1H13 earnings in line but lower dividends
KLCCP's 1H13 core net profit of RM274.2m was in line with our estimate, at 45% of our full-year forecast. However, 1H dividend per share of 12 sen accounted for only 38% of our full-year forecast.
We cut our DDM-based target price to RM7.00 from RM8.00, after reducing our dividend payout assumptions, while keeping our WACC at 7.1%. We maintain our Outperform call, with the injection of KLCCP's other assets such as Menara Dayabumi into the REIT as a re-rating catalyst. The injection will also lower taxes and improve earnings.

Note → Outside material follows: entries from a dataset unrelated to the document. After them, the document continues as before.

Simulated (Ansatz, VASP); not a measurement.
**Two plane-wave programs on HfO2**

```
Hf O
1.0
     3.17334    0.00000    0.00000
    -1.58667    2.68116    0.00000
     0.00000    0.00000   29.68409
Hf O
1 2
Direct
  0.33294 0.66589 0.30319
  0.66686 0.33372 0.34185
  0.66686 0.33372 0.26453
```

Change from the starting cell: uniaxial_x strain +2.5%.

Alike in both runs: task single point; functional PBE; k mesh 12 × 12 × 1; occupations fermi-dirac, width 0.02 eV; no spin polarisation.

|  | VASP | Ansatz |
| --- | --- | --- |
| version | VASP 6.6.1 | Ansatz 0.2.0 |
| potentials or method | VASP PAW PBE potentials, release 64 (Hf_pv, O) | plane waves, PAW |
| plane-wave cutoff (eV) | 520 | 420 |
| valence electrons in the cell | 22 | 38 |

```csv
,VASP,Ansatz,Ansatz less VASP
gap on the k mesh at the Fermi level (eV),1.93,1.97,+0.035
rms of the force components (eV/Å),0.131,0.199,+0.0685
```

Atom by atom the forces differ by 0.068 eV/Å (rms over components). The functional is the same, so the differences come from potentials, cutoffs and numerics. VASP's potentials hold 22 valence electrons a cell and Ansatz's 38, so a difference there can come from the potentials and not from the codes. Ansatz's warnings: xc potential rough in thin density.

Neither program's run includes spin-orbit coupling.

1H13 dividend of 11.95 sen
In 2Q13, KLCCP declared a dividend per share of 7.45 sen, which implies a dividend payout ratio of 72% for the group. This brings total dividend per share in 1H13 to 11.95 sen, which accounts for only 38% of our full-year DPS assumption. Thus, we lower our dividend payout assumption for the group to 85% from 95%. Our initial dividend payout assumption was based on the premise that the group will pay more than 95% of its FY13 earnings as dividends, as opposed to just the REIT.
2Q13 earnings review
2Q13 revenue rose by 9.4% yoy, driven mainly by the higher revenue of its property segment. The property segment’s revenue was up 16.6% yoy due to the renewal of the Petronas Twin Towers’ triple net lease for another 15 years beginning 1 Oct 2012. The retail division’s revenue increased 11.7% yoy due to the improved rental and occupancy rates.
REIT structure takes effect
KLCCP's 1H13 core earnings only formed 45% of our full-year forecast. However, we expect stronger earnings in 2H13, underpinned by the lower tax rates once the stapled REIT structure takes full effect in 2H13.